President Trump and the Republican-controlled Congress managed to make tax reform a reality in passing the Tax Cuts and Jobs Act late last year. The law combined some structural changes to elements like deductions and credits with reductions in tax rates for individuals and corporations. Proponents saw the passage of the bill as a victory for the American people, while opponents argued that the law's provisions were skewed toward corporate benefits with less dramatic impacts on individual taxpayers.
Yet less than three months after tax reform became law, its provisions are already under attack. In their proposal to fund $1 trillion in infrastructure investments, Senate Democrats released a plan earlier this month that sought to reverse many of the key provisions in the Republican tax reform package. In particular, the following five tax cuts would be watered down or eliminated in the Democratic proposal.

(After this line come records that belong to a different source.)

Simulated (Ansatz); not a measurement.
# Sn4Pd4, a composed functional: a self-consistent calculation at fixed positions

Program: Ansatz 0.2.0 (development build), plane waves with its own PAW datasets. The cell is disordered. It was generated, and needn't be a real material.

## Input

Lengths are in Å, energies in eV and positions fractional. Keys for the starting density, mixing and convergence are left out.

1. Eliminate the reduction in the top individual tax rate
Democrats have generally supported increasing the tax burden that wealthier taxpayers bear, and even after the restoration during the Obama administration of the Clinton-era 39.6% top tax bracket, some lawmakers have sought more. The new tax laws cut the 39.6% rate to 37% and boosted the income thresholds above which the top rate applied. Under the Democratic proposal, the top rate would return to 39.6%, but the new higher thresholds would remain in place. That would let upper-income taxpayers keep the benefit of having more of their income taxed at the lower 35% rate.
2. Take away new AMT exemptions and phaseouts
The Republican tax plan made changes to the alternative minimum tax that dramatically reduced its impact. The new laws boosted the exemptions from the AMT, but more importantly, they prevented those exemptions from phasing out for a much wider swath of AMT taxpayers than under previous law. Under the new law, exemption phaseouts don't begin until income reaches $500,000 for singles or $1 million for joint filers.
The Democratic proposal would cut the AMT exemption and phaseout levels back to their 2017 limits. That would potentially leave more people subject to AMT, because the reduction in conventional tax rates will have dropped more taxpayers below what the AMT would charge them. This provision would be the biggest revenue-provider of the five, with Democrats estimating $429 billion in increased revenue over the next 10 years.
3. Roll back the doubling of the lifetime estate tax exemption
Tax reform doubled the amount of money that can go to heirs after death without incurring estate tax, setting the 2018 amount at $11.18 million per person. Democrats characterized that move as a "giveaway to the billionaire class" and would return that to the 2017 levels, which was $5.5 million per person. It's not entirely clearly whether the proposal would apply retroactively to those who passed away earlier in 2018.
4. Eliminate lower tax rates on carried interest
The new tax laws didn't actually create the carried interest tax break, but Democrats argue that President Trump had campaigned on eliminating it but failed to do so. Opponents of the provision have long argued that allowing investment management professionals to have some of their income treated as capital gains is inappropriate because it's essentially compensation for services, but those who favor the break note that carried interest represents money at risk. In any event, the provision wouldn't be a huge revenue-raiser, with just $12 billion in increases over the next 10 years.
5. Taking away part of the corporate tax cut
Finally, Democrats argue that the tax reform package went too far in cutting corporate taxes. They would have preferred rates in a range of 24% to 28%, citing past negotiations between the two major parties. The proposal sets a 25% corporate tax rate, which would once again lead to another round of one-time charges for companies if passed.
A sign of things to come
In a Republican-controlled Congress and with a Republican president, there's no chance that the Democratic tax proposal will get implemented in the near future. In the long run, though, it could signal the tax strategy that Democrats will follow if they successfully dislodge their Republican rivals in future elections.